Law - Legal obligation

by BHAG SINGH

Do consider the risk of being saddled with obligations and responsibilities before you allow your name to be used in a transaction.

Relatives and friends can end up asking one another for a favour. Sometimes a favour may be sought by a mere acquaintance. The help sought can vary from case to case.

A friend may ask another to be a guarantor for his son’s scholarship. A relative may ask another for permission to use his name to buy a car on hire purchase. A parent may ask for a child’s name to get additional facilities.

Where a person accedes to such a request, he allows his name to be used for the purposes of the transaction.

In the case of a scholarship, he becomes a guarantor. Where a car is to be thus acquired, he becomes the hirer and where facilities are sought, he becomes the borrower.

In close relationships, it is difficult to refuse such requests for help. The person approached may agree to the request out of a sense of obligation. It becomes even more difficult when the other person is a parent or elder sibling.

If the scholarship holder finishes his studies and fulfils his obligations, the person for whom the car is secured promptly makes the instalment payments, or the facility obtained is maintained and serviced, there will be no cause for grievances.

Problems arise when there is a default by the party for whom the favour is done. In the case of a guarantee, when the scholarship holder does not complete his studies or having done so, refuses to honour his obligation to serve, the primary responsibility no doubt rests on him.

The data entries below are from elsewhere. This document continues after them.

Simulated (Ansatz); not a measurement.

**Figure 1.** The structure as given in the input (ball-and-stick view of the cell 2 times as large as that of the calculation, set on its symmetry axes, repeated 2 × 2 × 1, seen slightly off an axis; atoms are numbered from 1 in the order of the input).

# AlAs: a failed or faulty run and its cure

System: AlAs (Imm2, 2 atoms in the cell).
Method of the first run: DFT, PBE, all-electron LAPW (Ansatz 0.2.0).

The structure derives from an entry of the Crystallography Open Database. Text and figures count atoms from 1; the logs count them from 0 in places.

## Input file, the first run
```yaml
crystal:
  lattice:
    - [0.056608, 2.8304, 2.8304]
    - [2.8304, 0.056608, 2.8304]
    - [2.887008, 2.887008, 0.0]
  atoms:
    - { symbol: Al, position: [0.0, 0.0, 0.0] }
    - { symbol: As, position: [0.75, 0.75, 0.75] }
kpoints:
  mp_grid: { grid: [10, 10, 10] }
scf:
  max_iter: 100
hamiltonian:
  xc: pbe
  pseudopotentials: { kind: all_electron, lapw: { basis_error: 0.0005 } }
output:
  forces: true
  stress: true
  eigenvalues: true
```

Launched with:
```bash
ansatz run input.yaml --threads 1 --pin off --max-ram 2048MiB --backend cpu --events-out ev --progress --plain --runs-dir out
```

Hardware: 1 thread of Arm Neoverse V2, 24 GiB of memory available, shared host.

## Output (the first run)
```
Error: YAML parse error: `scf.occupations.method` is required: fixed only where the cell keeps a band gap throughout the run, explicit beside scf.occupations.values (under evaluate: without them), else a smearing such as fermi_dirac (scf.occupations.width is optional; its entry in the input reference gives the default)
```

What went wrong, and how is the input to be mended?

However, the donor of the scholarship would usually have contractually reserved the option to recover the amount due from the scholarship holder or guarantor. This being the case, it would not be open in the absence of express specific provision for the guarantor to limit his liability on a proportion basis.

In theory, a guarantor could enjoy some security. He could, after he has paid the amount, seek to be indemnified by the scholarship holder and in the absence of availability of such indemnity, seek contribution from the co-guarantors.

However, it could transpire that both the scholarship holder and the co-guarantor may not be in a position to indemnify or contribute as they do not have the financial means. In such an event, the right to indemnity may turn out to be shallow, if not non-existent.

The situation assumes a different complexity when a hire purchase transaction is entered into to help another acquire an item. Here the lender of the name is actually the principal in the transaction. He is the hirer and becomes directly liable to the party that provided the financing for the item, that is, the owner.

The fact that the hire purchase transaction is entered into for the benefit of a third party is irrelevant in the context of the dealings with the owner of the item in question.

If there is a default in payment of instalments which cannot be remedied, it becomes the hirer’s duty to make the car available to be repossessed. If the car is hidden away to prevent repossession, that itself would constitute an offence on his part.

On the other hand, if the car is repossessed and sold off, this may not be the end of the matter because the amount received may not be enough to settle the balance. The difference will become a debt owing from the hirer.

It is pointless for the hirer of the car to say that it was meant to be used by and paid for by the friend or relative in question, because this is an arrangement that does not concern the owner.

Where a person, in deference to the wishes of a family elder, allows his name to be used to obtain a financial facility, the fact remains that in so far as the transaction is concerned, he is the person who is entering into the contract.

There may in such cases be an element of “undue influence” under section 16(1) of the Contracts Act 1950. This section says that “A contract is said to be induced by undue influence where the relationship subsisting between the parties is such that one of the parties is in a position to dominate the will of the other and uses that position to obtain an unfair advantage over the other.”

In this regard, a person is deemed to be in a position to dominate the will of another “where he holds a real or apparent authority over the other, or where he stands in a fiduciary relation to the other”.

However, despite the existence of such a situation, the fact remains that the person who enters into the transaction will be held liable according to its terms. Even if the third party knows about the undue influence, the courts are inclined to take the view that since the influence is coming from a party not privy to the contract, it is not relevant.

So what should a person do when approached to become a guarantor or to allow his name to be used as a party in a transaction? There are a few issues to consider here.

It is important to consider the person involved whom one has been asked to assist, the nature of the transaction as well as the circumstances that make necessary or require such involvement in the transaction.

Another factor to consider would be to know the actual liability in the event of the friend or relative defaulting. Such a person may have the capacity to meet any obligations arising.

However, the uncertainties of life and unforeseen events can change the scenario. Thus it is a matter for the individual involved to consider whether in a worst-case scenario he would be able to discharge the obligations that arise.

Once these aspects have been considered, the risks involved can be appreciated. It would then be open for him to decide.